Roy Moore‘s attorney sent a demand letter to local Alabama media today, and it is objectively bad. By any and all measurable standards, it’s just poorly written.

The letter is addressed to Alabama Media Group–which publishes AL.com, the foremost and most popular Alabama publication reporting on the series of sexual assault allegations against Moore originally unearthed by the Washington Post earlier this month.

Penned by attorney Trent Garmon, the letter accuses AL.com of defamation, libel, slander, fraud, malice, suppression, wantonness, conspiracy and negligence.

Setting the tone of the letter is its first sentence. It reads:

Please allow this to serve as notice that our firm has been retained to represent The Foundation for Moral Law, it’s President Kayla Moore and Chief Justice Roy Moore.

For those unfamiliar with primary school punctuation, an apostrophe in the word “it’s” signals a contraction–a combination of the words “it” and “is” which is not what is intended here. So, that’s a very basic typo in the very first sentence. Things quickly unravel further from there.

The next two sentences steer clear of obvious errors, but the closing sentence of the first paragraph gets right back to it. “This letter is provided in anticipating of our firm preparing and filing a lawsuit against your client and its agents.” Remarkably, Garmon uses the word “its” correctly, but subs the incorrect word “anticipating” for the correct word “anticipation” which is probably close enough to how readers feel continuing on.

The next paragraph lays out a series of complaints about AL.com‘s reporting. To wit, Garmon chides the paper for: (1) reporting on the fifth woman accusing Moore of sexual impropriety; (2) reporting on the income paid to Moore and his wife by Moore’s own charity; (3) reporting on Moore’s alleged expenses and travel arrangements; (4) reporting on Moore’s alleged signing of his fifth accuser’s yearbook when she was 16-years-old; and (5) generally reporting on Moore’s reputation–as a sexual predator focused on high school girls–in and around Gadsden, Tennessee and his allegedly being banned from a mall there.

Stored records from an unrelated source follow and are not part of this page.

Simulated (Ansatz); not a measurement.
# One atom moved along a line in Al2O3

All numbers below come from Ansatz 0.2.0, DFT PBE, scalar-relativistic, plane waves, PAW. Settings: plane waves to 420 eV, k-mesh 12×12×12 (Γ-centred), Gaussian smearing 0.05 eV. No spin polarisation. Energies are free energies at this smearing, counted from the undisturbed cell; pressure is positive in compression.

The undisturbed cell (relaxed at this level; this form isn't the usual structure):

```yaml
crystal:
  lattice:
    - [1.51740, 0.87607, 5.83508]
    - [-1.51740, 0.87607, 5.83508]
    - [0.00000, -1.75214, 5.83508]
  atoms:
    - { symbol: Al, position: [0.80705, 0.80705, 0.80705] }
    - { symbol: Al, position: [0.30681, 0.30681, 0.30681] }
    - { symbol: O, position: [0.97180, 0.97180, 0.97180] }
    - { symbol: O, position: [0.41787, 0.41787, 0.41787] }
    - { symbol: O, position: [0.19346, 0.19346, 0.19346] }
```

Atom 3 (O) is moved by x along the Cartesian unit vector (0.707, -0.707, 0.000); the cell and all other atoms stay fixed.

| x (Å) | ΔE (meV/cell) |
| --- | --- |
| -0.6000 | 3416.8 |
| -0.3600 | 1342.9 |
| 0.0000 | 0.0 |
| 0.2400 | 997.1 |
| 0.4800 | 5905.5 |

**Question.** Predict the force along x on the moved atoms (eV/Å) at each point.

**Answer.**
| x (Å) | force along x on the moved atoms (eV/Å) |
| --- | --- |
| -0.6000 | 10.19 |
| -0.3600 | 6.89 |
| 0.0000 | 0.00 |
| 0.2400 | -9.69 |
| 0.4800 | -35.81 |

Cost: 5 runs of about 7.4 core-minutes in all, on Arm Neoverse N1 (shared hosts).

In the section referenced immediately above, the letter frequently invokes some variation of the words “carelessly,” “maliciously,” “falsely,” “libel,” and “slander.” Garmon may be unfamiliar with grade school grammar, but he is an attorney. These phrases are sprinkled throughout the document with an eye toward scaring AL.com into thinking the Moore camp has any actual, actionable claims for defamation by libel–that is, slander which is printed and broadcast to third parties.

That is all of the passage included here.